December 18, 2000
Mark Dodd -- East Timor independence leader Jose "Xanana" Gusmao has called for international support for a South African-style truth and reconciliation commission as the best means of achieving peace for his country.
Mr Gusmao said that after 24 years of violence, his country was divided on the question of justice, but he did not believe reconciliation could be fostered only through stiff penalties handed down by the courts for those responsible for last year's violence.
"I don't deny the need of justice. People sometimes say if you don't punish these people you will allow a political party to do the same because everyone now knows there is no justice. I, myself, don't believe in this process," Mr Gusmao said. His views clash with Dili's Nobel laureate Bishop Carlos Belo, whose sermons advocate stiff penalties for gross human rights violations.
More than 1000 East Timorese were killed in political violence after the referendum on independence from Indonesia on August 30, 1999. About 80 per cent of the country's infrastructure was destroyed and more than a quarter of a million people were deported to the West.

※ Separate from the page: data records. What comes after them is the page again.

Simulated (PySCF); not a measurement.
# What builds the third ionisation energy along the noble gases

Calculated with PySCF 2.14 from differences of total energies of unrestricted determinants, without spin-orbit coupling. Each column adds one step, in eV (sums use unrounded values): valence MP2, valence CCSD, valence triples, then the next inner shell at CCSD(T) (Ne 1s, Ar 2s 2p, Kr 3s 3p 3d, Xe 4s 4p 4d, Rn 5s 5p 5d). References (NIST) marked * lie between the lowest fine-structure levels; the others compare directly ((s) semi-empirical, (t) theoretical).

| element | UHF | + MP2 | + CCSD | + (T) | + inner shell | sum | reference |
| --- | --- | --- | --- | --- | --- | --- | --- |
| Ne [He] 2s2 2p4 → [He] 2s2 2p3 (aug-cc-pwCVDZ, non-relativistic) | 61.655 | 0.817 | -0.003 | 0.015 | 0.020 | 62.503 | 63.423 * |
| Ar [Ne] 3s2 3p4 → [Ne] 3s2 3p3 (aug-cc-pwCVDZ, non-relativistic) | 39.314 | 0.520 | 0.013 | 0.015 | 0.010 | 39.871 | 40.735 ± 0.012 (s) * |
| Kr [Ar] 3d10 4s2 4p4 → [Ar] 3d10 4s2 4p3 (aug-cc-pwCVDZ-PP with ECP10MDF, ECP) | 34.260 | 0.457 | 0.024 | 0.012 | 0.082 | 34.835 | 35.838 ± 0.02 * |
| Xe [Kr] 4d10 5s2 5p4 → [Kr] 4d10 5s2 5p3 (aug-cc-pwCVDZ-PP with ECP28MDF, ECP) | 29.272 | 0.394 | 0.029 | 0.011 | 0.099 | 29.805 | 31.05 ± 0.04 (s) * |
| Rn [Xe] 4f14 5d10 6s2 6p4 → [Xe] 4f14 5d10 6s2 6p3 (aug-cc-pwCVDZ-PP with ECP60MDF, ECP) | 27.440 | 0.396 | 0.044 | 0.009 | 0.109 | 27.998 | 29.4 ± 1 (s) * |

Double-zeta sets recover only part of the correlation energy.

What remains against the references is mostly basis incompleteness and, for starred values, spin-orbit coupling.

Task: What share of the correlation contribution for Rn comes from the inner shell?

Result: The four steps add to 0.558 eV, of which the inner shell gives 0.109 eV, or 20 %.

UN-administered courts are now preparing to hear the first war crimes cases against Indonesian army-backed militia leaders accused of organising the violence.
But Mr Gusmao warned these proceedings might jeopardise sensitive talks aimed at securing the return of thousands of East Timorese refugees still living in militia-controlled camps in West Timor.
"Nobody in the world said to [Nelson] Mandela `your commission of truth and reconciliation is unacceptable', everybody applauded it," he said. "To us [East Timor], it seems there are demands. How can we dream of being a model of justice in the world. My problem is if you try the militia, one or two immediately, the others will not come."
He said he supported community-based reconciliation in which the leaders of pro-autonomy political parties and organisers of the violence returned to the scene of their crimes and asked for forgiveness.
In August during the national congress of the pro-independence National Council of Timorese Resistance, Mr Gusmao said community leaders demanded such an apology.
"They said, `We demand that the political parties that caused suffering to the people go to the people, talk to the people and ask for forgiveness and promise not to do it again'," he said.
"I'm thinking of a process of reconciliation here that can avoid instability in the future and one that people can accept. I will not say no justice, but in a process maybe like South Africa," he said. He believed reconciliation from the heart was more effective than legal justice.
Mr Gusmao said he would keep pressuring the United Nations Transitional Administration in East Timor for a date for full independence and a transfer of sovereignty.